Post-Interview Ghosting

Ghosting: the act or practice of abruptly cutting off all contact with someone (such as a former romantic partner) usually without explanation by no longer accepting or responding to phone calls, instant messages, etc.

I work as a life coach for a number of high-functioning educators. Some are teachers, some are school or district leaders, and some work in nontraditional roles. Most of my clients are in transition; they are actively seeking new roles or wondering if it is time to leave the role they are in. We often use this diagram as they decide what their next step might be:

The diagram helps to define the distinct differences and clear connections among profession, vocation, passion, and/or mission. It also helps define why these elements matter for a life worth living.

These folks are professionals. They are thoughtful, passionate, and dedicated. Some of them have spent decades in education, often for the same organization. They are ideal employees, yet more and more of them are leaving. Recently, I’ve noticed a pattern as to why: they applied and interviewed for a job that met many or all of the criteria in the Ikigai diagram and they were not chosen. 

Now, rejection is part of life, but it is usually not the rejection itself that demoralized these folks; it’s the lack of communication as to why they were not chosen and someone else was. These normally resilient and confident professionals start to fill in the blanks themselves and spiral into self-doubt, something they described as the hardest time in their entire careers. They don’t know which part of their skillset is valued, they don’t know what they did “wrong” during the interview, and – if they were rejected for a job within their current organization – they don’t know if they have the approval of their organization’s leadership.

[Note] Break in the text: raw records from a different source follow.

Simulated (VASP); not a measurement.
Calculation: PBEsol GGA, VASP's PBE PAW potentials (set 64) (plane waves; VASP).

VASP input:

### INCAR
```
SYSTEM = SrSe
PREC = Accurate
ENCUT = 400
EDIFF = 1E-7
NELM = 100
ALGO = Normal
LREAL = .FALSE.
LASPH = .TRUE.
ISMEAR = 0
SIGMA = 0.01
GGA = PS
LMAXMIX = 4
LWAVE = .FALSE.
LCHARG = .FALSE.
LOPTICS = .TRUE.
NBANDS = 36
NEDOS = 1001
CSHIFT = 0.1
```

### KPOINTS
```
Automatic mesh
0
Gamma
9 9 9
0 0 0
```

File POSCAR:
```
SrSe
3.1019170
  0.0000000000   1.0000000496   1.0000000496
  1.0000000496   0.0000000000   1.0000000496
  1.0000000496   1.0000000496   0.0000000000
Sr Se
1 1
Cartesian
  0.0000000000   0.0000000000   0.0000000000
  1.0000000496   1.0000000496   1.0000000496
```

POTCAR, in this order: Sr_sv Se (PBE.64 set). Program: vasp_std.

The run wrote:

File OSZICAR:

A solution to this problem is simply a phone call from someone on the interview panel to people who did not get the job. This can include some basic feedback on what they did well and what was valued by the panel, as well as some areas where they can grow, and possibly a bit of information to explain why the chosen candidate was a better fit for the job. This seems so simple, yet it happens infrequently. Not doing it has a high cost.

If you conduct interviews, do you call the rejected candidates? Why or why not? Have you ever gotten a phone call after being turned down for a job? How did it make you feel? Have you ever had to make a call just to find out that you didn’t get a job? How did that affect you?